18 Apr 2018

EQC Minister: Houses not properly assessed could cost millions

10:24 am on 18 April 2018

The government could be on the hook for hundreds of millions of dollars over the Earthquake Commission's failure to assess earthquake damage in Christchurch, Minister Responsible for EQC Megan Woods says.

Megan Woods at the habour reopening in Kaikoura. 14 November 2017.

Photo: RNZ / Claire Eastham-Farrelly

The number of people who bought homes where damage was not properly assessed has now climbed to 664 and Megan Woods said this could be just the tip of the iceberg.

While EQC had paid out the first $100,000 worth of damage on these homes, private insurers were often refusing to pay the remainder of the repair bill which could run into hundreds of thousands of dollars.

Ms Woods wanted to fund a test case to establish whether liability sat with EQC or with the private insurer, Southern Response.

She said it could take as long as 18 months to resolve that matter and how much it might cost.

"It could be $100 million, it could be $200 million and we don't know. And that's why I've asked EQC to start doing some work that if the Crown were found to be liable, what the potential liability could be."

She said it was disappointing the previous government did nothing to tackle the issue, despite knowing about it since 2016.

Former Christchurch earthquake recovery minister Gerry Brownlee rejected Ms Woods assertion. He told Morning Report it was disrespectful to claimants to describe the rise as a 'blow-out' and said problems were dealt with as they arose.

"67,000 repairs were done by EQC. Every house is different, every issue is different. They were never overlooked or ignored."

Mr Brownlee said the only solution to the problem would have been to halt the sales of houses, which would have been impractical.

"We could not ban people from selling houses."

He refused to comment on what might be an acceptable timeframe for repairs to be completed and doubted the final cost of the repairs would be as high as Ms Woods predicted but said it would be unknown.

"The important thing is that we get the work started," he said.

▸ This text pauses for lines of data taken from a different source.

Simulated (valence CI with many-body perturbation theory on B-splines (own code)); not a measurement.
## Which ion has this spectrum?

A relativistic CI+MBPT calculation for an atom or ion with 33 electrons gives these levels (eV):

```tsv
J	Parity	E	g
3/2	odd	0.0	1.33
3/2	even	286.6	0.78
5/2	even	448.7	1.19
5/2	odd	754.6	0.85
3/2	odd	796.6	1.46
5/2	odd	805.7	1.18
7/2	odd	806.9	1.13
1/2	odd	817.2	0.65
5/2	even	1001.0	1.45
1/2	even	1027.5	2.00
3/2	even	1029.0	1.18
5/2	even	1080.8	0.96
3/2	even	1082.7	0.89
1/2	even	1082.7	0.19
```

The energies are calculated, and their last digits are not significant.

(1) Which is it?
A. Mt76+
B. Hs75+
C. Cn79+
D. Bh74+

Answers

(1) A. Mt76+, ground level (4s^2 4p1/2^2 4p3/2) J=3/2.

Earthquake Commission chief executive Sid Miller told Morning Report he had known of the problems with repairs for as long as he had been in charge of the commission. He said work on the question of liability had been going on for some months but it was still unclear where it lay.

"This is why we need the declaratory judgement."

Mr Miller was unable to say whether more problems could be found in homes that had not been properly assessed.

"Could there be more? Yes, there could be more."

Mr Miller apologised to claimants for the situation they found themselves in and said EQC "will continue to be there for these people to address their situation".